Ask any teacher, parent, or politician what’s wrong with today’s education system and they’ll all have a different answer. Some will say it’s the absurd amount of testing. Others will lay the blame at the feet of the teachers. Another group will argue that poor curriculum is the driver.
Veteran teacher Martin Robinson may well have agreed with each of those complaints over his long career as an educator. A self-proclaimed rebel in his own school years, Robinson eventually became an acclaimed drama teacher, who learned to buck popular education trends in order to get his students to think outside of the box.
Robinson’s experience in the classroom eventually led him to the belief that something was wrong with the current education system. In his book, Trivium 21c, Robinson explains:
“Most poignantly I was beginning to see the results of the changes in education: kids were more focused on exams, grades, and learning how to pass, and as a result were becoming less independent and less creative. … This new breed of students were customers demanding a service, and the school was delivering this service to them. These customers sat at the table getting fat on the courses they were being fed, some of them force-fed. No longer were the students expected to enter the kitchen; rather they chose from a menu and expected it to be served up ready-cooked. This is the problem with spoon-feeding: the whole process devalues the making and concentrates on the service.”
Troubled by what he saw, Robinson set out to find a different way. What he discovered was the Trivium, the education approach successfully used for centuries, but abandoned only in the last 100 years or so.

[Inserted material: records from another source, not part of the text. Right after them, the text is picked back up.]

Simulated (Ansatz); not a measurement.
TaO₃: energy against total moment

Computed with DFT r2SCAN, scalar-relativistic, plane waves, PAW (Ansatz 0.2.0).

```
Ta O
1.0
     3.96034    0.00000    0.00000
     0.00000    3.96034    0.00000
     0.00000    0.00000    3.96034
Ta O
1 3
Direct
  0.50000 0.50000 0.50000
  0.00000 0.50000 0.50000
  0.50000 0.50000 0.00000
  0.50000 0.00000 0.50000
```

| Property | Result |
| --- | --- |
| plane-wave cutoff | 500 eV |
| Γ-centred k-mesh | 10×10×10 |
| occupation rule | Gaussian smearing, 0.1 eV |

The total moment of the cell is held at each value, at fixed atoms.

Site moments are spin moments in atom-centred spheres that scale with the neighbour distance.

According to Robinson, the Trivium prepares “young people for the future with lessons from the past” and then teaches them to dialogue, debate, and branch off of those same lessons to create new thoughts and ideas. In essence, the Trivium approach to education instills children with the tools they need to become creative, life-long learners.
The current spoon-feeding approach to education is clearly not working for today’s students. Do you think Robinson is correct in suggesting that a return to the Trivium educational model might be a solution to today’s schooling woes?